20 Years on the Edge

July 15 – August 26 2023

Opening Reception: Thursday, July 20, 6-9 pm
Closing Reception: Thursday, August 17, 6-9 pm

Atlantic Works Gallery is celebrating its 20th anniversary with an exhibition showcasing member artists throughout its twenty-year history. From its founding members to new members, our gallery represents artists from diverse backgrounds of art and culture.

The Atlantic Works Building on Border Street was built in 1893 and was used to build and repair naval ships. In the 1990s the building was gradually taken over by artists looking for affordable studio space. In 2003 the occupants of the building rented a top floor studio as a space for art and ideas, naming it Atlantic Works Gallery. This evolved into a cooperative gallery with member artists doing all the work of running a gallery, with new exhibitions each month.

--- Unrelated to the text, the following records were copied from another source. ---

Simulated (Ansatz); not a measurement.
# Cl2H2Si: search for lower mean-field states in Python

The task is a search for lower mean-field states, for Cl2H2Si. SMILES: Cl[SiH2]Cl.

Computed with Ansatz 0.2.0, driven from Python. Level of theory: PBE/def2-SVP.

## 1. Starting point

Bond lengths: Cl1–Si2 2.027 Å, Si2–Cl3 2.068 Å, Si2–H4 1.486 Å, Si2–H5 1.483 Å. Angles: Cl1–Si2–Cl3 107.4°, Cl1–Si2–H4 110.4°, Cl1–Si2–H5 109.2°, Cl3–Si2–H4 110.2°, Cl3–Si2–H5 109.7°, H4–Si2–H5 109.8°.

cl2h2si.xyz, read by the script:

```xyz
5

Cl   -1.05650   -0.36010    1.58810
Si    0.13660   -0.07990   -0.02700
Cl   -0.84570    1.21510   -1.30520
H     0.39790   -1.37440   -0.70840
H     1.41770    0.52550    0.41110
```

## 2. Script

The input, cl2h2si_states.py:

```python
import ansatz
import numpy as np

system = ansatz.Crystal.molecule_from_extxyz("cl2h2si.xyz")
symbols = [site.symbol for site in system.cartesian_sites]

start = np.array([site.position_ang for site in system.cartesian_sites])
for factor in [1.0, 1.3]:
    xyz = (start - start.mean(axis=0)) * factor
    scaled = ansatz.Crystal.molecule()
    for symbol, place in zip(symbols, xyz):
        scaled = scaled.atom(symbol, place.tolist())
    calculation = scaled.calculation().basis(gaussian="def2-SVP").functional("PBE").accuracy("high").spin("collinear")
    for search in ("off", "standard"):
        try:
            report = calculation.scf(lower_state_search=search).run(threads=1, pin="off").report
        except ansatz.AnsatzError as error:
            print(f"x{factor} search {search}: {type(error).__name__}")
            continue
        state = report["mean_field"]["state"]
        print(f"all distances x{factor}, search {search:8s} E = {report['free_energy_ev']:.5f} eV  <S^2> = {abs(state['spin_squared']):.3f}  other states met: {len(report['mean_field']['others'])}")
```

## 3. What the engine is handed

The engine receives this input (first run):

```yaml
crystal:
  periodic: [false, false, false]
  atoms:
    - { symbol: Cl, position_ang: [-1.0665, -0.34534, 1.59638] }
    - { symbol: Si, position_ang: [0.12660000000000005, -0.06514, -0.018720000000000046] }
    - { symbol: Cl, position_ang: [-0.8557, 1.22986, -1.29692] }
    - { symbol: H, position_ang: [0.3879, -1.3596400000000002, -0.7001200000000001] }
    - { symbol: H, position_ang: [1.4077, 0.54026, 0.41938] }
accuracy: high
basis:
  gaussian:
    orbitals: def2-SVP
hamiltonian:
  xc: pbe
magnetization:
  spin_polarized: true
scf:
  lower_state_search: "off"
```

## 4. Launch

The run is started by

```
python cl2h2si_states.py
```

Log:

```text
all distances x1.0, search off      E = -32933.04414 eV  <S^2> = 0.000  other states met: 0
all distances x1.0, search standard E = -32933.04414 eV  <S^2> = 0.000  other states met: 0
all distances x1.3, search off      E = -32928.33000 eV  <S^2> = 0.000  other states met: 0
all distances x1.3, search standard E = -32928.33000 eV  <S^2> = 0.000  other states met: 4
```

In 2006 the building was purchased by the East Boston Community Development Corporation who gutted and rebuilt the old leaky, but colorful building providing the Atlantic Works Gallery with a larger and improved space. The EBCDC has now, in our twentieth year, built a sparkling new space for Atlantic Works Gallery on the ground floor. This old marine building is located on the edge of the Boston Harbor and has dramatic views of the Boston skyline.

The arts community is an integral part of the East Boston community as a whole and 20 Years on the Edge is a celebration of that relationship.

20 Years on the Edge will also celebrate AWG’s new ground floor gallery space in the Atlantic Works building at 80 Border Street. We would like to thank the EBCDC for creating this new space, as well as the East Boston Foundation for their continued support over the years, enabling our artists to continue to share their work with the community.

May 4-27

Opening Reception, Thursday, May 4, 6-9 pm
Third Thursday Reception, May 18, 6-9 pm

Eric Hess is taking the meaning of M’aidez as the literal translation of ‘help me’ tying it in with traditional European Mayday when humans salute the earth. 

Humans dancing around a maypole adorned in flower crowns might not have the impact that is needed now that our planet seems to be dying. Hess will explore through photography, video and objects how people celebrate and the consequences of human actions and demonstrate how nature usually wins in the end.

Ian Babylon has prepared a collection of works where both mortal and divine are asking for help, assistance, intercession, intervention. 

Using classical & contemporary visual elements Babylon recomposes collaged works into newly cast surrealist mythologies familiar yet novel for today and tomorrow to come.

April 8-29

Opening Reception, Saturday, April 8, 6-8 pm
Third Thursday Reception, April 20, 6-9 pm

We all have challenges to overcome, from getting to work to bringing food on the table to dealing with health or mental health issues. Artists often use their art as an outlet for their own challenges and a means of expressing not only their own soul but the human soul. In this exhibit, Kristen and Sandrine use colors and various artistic techniques to express their inner demons as well as hopes. They will let these fly away on the canvas or other supports to liberate their souls and attempt to create their own world of happiness.

Making Connections

a New Members Exhibition featuring the work of
B. Amore, Julie C Baer, Maryellen Cahill, and Beth Plakidas

February 4 – March 25

B. Amore creates multi-media wall assemblages incorporating found objects, text, photos on silk, stone, bronzed gloves. The focus of her current work honors the reality of our commonly shared humanity.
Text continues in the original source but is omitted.